Dangers of the Appalachian Trail

In August, famed ultrarunner Karl Meltzer will try to break the Appalachian Trail thru-hike speed record. He is going to wear out about 18 pairs of shoes and he is gunning to accomplish the whole task in under 54 days.

Now is the time of year when many people take excursions on this legendary trail. The Appalachian Trail is over 2,000 miles long and goes from Maine all the way down to Georgia. Over 2 million people walk on it for at least one day each year. About 3,000 people hiked the entire trail in 2014.

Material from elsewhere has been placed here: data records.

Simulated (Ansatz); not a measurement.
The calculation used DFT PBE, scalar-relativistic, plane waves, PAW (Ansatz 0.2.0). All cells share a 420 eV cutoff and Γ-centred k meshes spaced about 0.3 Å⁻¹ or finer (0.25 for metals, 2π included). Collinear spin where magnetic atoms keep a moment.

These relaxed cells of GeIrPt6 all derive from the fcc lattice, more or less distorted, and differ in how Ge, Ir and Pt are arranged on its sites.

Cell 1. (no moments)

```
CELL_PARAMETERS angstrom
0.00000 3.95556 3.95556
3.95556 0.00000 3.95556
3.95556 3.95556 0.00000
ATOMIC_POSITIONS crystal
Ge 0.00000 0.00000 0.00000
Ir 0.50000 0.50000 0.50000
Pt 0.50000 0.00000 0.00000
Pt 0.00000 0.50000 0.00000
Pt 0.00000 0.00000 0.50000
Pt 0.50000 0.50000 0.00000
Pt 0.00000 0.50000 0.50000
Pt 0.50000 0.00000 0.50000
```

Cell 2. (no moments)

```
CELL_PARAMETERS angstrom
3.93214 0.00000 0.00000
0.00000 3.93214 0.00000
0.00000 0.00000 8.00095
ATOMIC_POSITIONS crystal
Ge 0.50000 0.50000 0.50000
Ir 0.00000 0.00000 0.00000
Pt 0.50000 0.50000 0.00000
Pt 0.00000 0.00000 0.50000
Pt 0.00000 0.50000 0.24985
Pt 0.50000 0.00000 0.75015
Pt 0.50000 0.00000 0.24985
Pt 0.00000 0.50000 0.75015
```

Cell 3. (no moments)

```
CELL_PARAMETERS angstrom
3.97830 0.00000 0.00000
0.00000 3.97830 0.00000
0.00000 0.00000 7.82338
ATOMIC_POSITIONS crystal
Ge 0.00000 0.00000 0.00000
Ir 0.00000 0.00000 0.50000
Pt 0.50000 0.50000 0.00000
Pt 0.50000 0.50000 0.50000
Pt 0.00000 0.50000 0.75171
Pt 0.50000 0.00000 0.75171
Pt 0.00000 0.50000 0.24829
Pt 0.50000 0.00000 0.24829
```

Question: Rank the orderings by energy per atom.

Many are unaware of the hazards of traversing the trail and each year hundreds of people get injured or worse. For the most part, the trail is safe. There are a number of things to watch out for that anyone considering hiking even part of the trail need to be wary of.

There are several large streams and swamps that need to be crossed that people have drowned in. Once you’ve fallen into a swamp, your heavy backpack can drag you under and make it impossible for you to escape.

There are wide open areas where people have been nearly hit by lightning.

Many people get injured falling and need to be carried out. There are stretches of the trail where it is 50 miles or more between civilized areas. If you get hurt in the wrong place, you might be in big trouble.

The key to staying safe on the trail is to never travel alone and always err on the side of caution.